One of the biggest arguments against atheism is that something can’t have come from nothing. Peering back into the history of the universe, no one in science can account for the origin of any of the matter in the big bang. Because its origin can’t be attributed to any scientific law, it must be proof of the existence of a creator. Stephen Hawking points out that if the conditions of the big bang had changed in any small way, and the resultant rate of expansion of the universe had been altered by one one-millionth of a percent slower or faster, the necessary conditions to form planets, and sustain life on them, would never have been met.
We cannot account for our origins, the “something” from which the universe sprang, we can say with a fair amount of certainty that there is a great deal of nothingness waiting for us. Leonard Susskind described the theory of conservation with an example of an ink drop falling into a bathtub.
As the ink diffuses, eventually becoming invisible, it would still be possible to determine where that ink had come from, from what height it had been dropped, what shape and size the dropper had been, and how much ink there might have been in it. The only stumbling block is that we’re not that good at math yet, and we don’t have instruments fine enough to detect the movement and energy exchange of sub-atomic particles.
While we will eventually be able to infer a great deal about our origins, and the origins of the stuff with which we are made, I don’t think there’s any reason to believe our ends will be divine. The ink may have come from a dropper held in some ethereal otherness above the bathtub, but it is not going to be returning to that dropper ever again. Things fall apart, they don’t fall back together again. If there is a heaven somewhere, it’s behind us, not waiting up ahead.
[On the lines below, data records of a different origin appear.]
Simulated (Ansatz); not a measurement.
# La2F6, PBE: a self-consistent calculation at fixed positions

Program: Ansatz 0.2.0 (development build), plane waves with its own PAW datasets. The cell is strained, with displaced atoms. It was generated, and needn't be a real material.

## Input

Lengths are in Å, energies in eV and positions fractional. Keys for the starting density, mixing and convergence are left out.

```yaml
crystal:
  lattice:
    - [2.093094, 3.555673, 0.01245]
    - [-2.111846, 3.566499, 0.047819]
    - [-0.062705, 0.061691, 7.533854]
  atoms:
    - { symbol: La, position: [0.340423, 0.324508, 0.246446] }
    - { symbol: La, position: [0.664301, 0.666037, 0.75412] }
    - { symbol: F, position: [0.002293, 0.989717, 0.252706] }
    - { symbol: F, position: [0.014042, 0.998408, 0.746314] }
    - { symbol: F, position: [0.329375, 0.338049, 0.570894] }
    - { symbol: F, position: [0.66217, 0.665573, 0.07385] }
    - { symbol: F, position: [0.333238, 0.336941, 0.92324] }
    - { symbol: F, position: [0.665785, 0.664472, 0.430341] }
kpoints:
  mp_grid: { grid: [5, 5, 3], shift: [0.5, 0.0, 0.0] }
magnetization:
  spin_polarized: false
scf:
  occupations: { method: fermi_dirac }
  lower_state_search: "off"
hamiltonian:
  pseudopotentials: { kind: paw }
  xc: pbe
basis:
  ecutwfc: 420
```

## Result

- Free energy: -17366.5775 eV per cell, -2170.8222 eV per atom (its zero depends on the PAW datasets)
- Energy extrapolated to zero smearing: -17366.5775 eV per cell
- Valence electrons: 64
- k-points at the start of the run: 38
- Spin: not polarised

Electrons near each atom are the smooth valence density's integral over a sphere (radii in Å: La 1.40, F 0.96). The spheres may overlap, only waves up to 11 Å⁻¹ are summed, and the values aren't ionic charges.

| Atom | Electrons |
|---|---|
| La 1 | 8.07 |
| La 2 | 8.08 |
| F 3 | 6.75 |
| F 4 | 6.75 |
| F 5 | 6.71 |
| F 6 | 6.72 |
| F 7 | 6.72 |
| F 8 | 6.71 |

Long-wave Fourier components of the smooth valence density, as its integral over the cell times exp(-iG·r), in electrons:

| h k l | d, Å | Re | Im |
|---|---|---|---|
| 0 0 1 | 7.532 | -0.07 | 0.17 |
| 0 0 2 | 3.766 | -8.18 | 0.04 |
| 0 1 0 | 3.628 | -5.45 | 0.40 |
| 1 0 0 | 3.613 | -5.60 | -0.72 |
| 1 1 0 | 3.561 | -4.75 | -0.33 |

When my other friend N left for New York last year she told me to be thankful for the brief romance we had. We had the best part of any relationship, she said; the idealistic beginning, when everything is in orbit around the center of gravity that inevitably becomes more and more distant over time. We got the warm glow of those first moments, the big bright bang, the smiling hello.
If you look back on these experiences, it’s mind-boggling. It’s all but impossible to imagine two specific people might have bumped into one another and felt some common and innate gravity. To follow the history of each of our separate lives up to that point of meeting is to tempt the notion of fate. A cosmic sneeze could have thrown the whole thing off. The odds are two in seven billion, which is close enough to zero so as to be considered null. And still it happens; all the time, everywhere, and every day.
And then, almost as soon as it’s happened, by the very nature of its origin, the interminable drift begins. The interim is a process of holding on for as long as possible against the pull of infinite dissolution.
I hardly knew Rannie. I used to get her emails in the mornings when I’d come into the office and turned on my computer, rifling through the days first wave of press releases. I saw her a few times at parties and press events, we made small talk. We had a common interest in a charity.
Today she’s gone. But I can still remember her when. And so I will. For as long as I can.